Duplicate Finder

Duplicate finder is a tool for discovering and tracking near and exact duplicates in documents. This tool is a part of DocLine project.

Quick Guide

Document Preparation

If you have a software document for duplicate search you should convert it to plain text and wrap into two XML tags before (see Examples). For many document formats you can do this using Pandoc utility and wrap-into-xml.py Python script which is located in the tool source code folder. See example command line (both Windows and UNiX) below:

pandoc -t plain MyDocument.docx | python wrap-into-xml.py >MyDocument.pxml

Reuse Map (Re)Generation, Pattern Selection, Near Duplicate Search and Analysis

To see reuse map, you can launch Duplicate Finder using its duplicate-finder.py startup script. You can select input document file (MyDocument.pxml above) and adjust following options:

minimal and maximal duplicate size (in tokens) the tool should consider;
minimal duplicate number the tool should consider.

Roughly speaking, token stands for a word here.

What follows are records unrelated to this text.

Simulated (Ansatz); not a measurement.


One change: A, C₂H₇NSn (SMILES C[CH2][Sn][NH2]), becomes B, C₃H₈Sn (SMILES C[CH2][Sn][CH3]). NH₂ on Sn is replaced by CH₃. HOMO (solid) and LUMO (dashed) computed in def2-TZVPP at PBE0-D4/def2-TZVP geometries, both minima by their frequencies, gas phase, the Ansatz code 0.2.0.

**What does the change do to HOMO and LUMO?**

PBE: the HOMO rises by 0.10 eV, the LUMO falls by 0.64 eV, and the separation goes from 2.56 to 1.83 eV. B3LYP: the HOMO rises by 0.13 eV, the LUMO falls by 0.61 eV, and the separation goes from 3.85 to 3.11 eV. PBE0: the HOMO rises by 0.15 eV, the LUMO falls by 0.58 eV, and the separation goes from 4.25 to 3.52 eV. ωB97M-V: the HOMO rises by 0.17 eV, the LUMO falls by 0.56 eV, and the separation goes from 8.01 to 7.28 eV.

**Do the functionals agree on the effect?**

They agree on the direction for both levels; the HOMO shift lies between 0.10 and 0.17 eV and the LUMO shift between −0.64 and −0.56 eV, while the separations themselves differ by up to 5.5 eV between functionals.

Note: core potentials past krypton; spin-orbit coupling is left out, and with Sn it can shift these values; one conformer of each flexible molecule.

Then you can get a visualized document reuse map in the browser (brief reuse map in the right panel and source document in the left panel). After clicking right panel, left one scrolls to the corresponding place in the source. Places colored with more saturated red color repeat more times in the document and are more interesting.

Then you can select interesting text fragment with mouse, hit any key and confirm searching for it. This text fragment is a search pattern.

Next step will search near duplicates from the document which correspond to search pattern selected. Searching can take some time on large fragments and documents. When it is complete, duplicate browser is launched. With this browser, you can select duplicates found, correct their boundaries and mark them as useful or useless ones for future analysis and then save source document with duplicates marked. To mark fragments usable or useless and to save source document, source document context menu is used.

When running the tool next time, known duplicates will not affect reuse map, so reuse map will get cleaner and cleaner.

(Near) Duplicate Report

Using a checkbox, you can select to display already marked duplicates instead of building reuse map, and then export report with File menu if needed.

Source Code

Source code is available in Git repository, under the tool subfolder.

Examples

Here are examples of open source projects documentation available. Reuse maps and duplicate lists are created using Duplicate Finder toolkit.

Project	Document	Source (plain text)	Clean reuse map	Reuse map with duplicates marked	(Near) Duplicates
GIMP	User Manual	Download, 1574K	Browse	Browse	Browse 17 groups
Python Requests	API Reference	Download, 36K	Browse	Browse	Browse 11 groups

System Requirements

Python

Python 3.4.x
PyQt5 5.5.x
LXML
Python-Levenshtein — the most tricky install:
- On Windows, update Pip: python -m pip install --upgrade pip
- Download either python_Levenshtein-0.12.0-cp34-cp34m-win32.whl or python_Levenshtein-0.12.0-cp34-cp34m-win_amd64.whl, which fits your Python
- pip install <your_package>.whl
PyContracts, pygments, NumPy, intervaltree, bottle — pip install PyContracts pygments NumPy intervaltree bottle

Package versions – most recent ones compatible with Python 3.4.

Note: newer PyQt and Python can also be used in case your distribution contains QtWebkit as in PyQt 5.5.x

Operating System

x86 or x86_64 architecture PC to run Clone Miner, Windows or UN*X
on UN*Xes:
- Wine

Recent publications

D. V. Luciv, D. V. Koznov, H. A. Basit, A. N. Terekhov. On Fuzzy Repetitions Detection in Documentation Reuse. In Programming and Computer Software, 2016, Vol. 42, No. 4, pp. 216–224.
D. Koznov, D. Luciv, H. Basit, O. Lieh, M. Smirnov. Clone Detection in Reuse of Software Technical Documentation. In Lecture Notes in Computer Science, Vol. 9609, 2016, pp. 170-185 (10th International Andrei Ershov Informatics Conference on Perspectives of System Informatics, PSI 2015)

License

Sources with PyQt mentioned are licensed under GPL v3. Documentation in tests folder is licensed under the terms of its initial sources licenses. Everything other is licensed under LGPL v3.